This is Jay talking
There are some rules in civilised countries which are basic. They are uniformly observed and the failure to live by them provokes the kind of enduring furore that Labour's handling of the 1981 election results caused in this country. To be fair though,...
There are some rules in civilised countries which are basic. They are uniformly observed and the failure to live by them provokes the kind of enduring furore that Labour's handling of the 1981 election results caused in this country.
To be fair though, it is praiseworthy - albeit normal behaviour in a democracy - for the Labour Party now to fully recognise the PN's mandate to govern. Its parliamentary and popular majority is miniscule but Joseph Muscat and his team have never for a moment placed the legitimacy of the government in any doubt.
For sure, their parliamentary opposition is entirely directed towards bringing it down at the first available opportunity - but to do that is another, acceptable, rule of a modern state.
The latest strategy in Labour's bid to achieve its aims is fairly clear: Identifying potentially divisive issues. This is not too difficult given the tough times we are facing, but, critically, they must have the potential to split the unity of the PN's parliamentary group.
A parliamentary motion to discuss the subject so identified is proposed and, with the trap set, a wait-and-see approach is taken. If all goes according to plan someone or other from government's backbench may rise to the bait and regale the opposition with a victorious vote.
It happened first with the proposed motion on the St John's Co-Cathedral museum extension and the mutterings and rumblings that were emerging from the backbench made it apparent (at least to observers like myself) that the government was not guaranteed to win the day. Labour looked forward to the debate with keen anticipation, sensing blood, but was denied its first trophy when the Prime Minister withdrew the proposed project.
Lawrence Gonzi emerged undefeated but his counter-strategy is hardly a course of action he can consistently pursue. Undeterred, and not entirely dissatisfied with the outcome of things, Labour upped the ante and in loud and indignant tones demanded a motion to urgently discuss illegal immigration.
On this too, Muscat must have reckoned that there was some PN backbencher out there who would play his game. Indeed, as Jeffrey Pullicino Orlando rose to say his piece (in The Times) it felt as though the Leader of the Opposition was reeling him in.

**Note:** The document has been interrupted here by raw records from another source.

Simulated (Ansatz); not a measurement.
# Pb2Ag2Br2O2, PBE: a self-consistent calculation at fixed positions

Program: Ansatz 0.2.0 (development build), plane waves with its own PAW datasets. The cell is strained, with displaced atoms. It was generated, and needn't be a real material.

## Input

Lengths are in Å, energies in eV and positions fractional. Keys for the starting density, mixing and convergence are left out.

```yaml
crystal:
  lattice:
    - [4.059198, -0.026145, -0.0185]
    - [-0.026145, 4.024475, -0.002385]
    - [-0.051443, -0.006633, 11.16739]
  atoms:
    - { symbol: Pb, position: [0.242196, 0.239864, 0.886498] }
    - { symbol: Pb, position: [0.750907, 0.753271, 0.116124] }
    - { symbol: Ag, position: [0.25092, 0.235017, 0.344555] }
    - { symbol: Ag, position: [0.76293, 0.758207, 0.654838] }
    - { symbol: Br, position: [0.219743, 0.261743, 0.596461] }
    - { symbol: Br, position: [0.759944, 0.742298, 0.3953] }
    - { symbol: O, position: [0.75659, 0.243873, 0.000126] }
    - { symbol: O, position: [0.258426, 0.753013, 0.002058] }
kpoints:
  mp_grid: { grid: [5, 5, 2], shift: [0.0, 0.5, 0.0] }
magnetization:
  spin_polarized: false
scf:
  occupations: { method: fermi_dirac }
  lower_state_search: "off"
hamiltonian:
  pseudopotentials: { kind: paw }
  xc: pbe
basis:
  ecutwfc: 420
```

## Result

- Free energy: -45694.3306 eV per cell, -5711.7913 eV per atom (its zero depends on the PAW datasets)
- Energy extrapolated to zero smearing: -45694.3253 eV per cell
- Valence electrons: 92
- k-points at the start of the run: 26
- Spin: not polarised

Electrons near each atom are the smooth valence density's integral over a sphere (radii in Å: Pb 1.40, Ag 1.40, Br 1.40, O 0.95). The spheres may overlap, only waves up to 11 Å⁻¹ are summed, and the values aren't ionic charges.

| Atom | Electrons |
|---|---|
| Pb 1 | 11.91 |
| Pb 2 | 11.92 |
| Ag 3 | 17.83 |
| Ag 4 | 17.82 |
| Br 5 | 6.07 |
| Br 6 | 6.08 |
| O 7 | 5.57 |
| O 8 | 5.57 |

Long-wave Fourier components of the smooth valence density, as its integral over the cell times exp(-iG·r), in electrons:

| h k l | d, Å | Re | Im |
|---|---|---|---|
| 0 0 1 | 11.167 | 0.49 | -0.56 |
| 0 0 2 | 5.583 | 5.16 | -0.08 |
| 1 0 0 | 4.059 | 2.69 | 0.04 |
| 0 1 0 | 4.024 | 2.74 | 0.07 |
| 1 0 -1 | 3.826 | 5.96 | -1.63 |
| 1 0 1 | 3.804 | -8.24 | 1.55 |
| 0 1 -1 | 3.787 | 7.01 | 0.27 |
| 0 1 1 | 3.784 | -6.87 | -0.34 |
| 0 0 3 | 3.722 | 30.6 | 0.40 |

What Pullicino Orlando said is beside the point. The point isn't even that his utterances suggest he will go against the party whip. Indeed, I would be the first to defend the right of anyone in politics to heed the deepest burnings of his conscience over party discipline.
The point is that his posturing over St John's and his suggested treatment of illegal immigrants goes against the basic values of the party he chose to represent in the general election: For all its enormous imperfections, the creation of the Malta Environment and Planning Authority represents our desire to have independent studies and planners replace pure political discretion in the physical construction of our society.
The motion on St John's should have ended with a unanimous vote in favour of determining whether or not it was possible to attempt the project at all. Then, if an affirmative was forthcoming from the geologists and other experts, a decision would be taken as to whether it was still desirable.
That did not happen; it was torpedoed politically. How is that, in essence, different to the situation we had when the Minister of Works was Lorry Sant?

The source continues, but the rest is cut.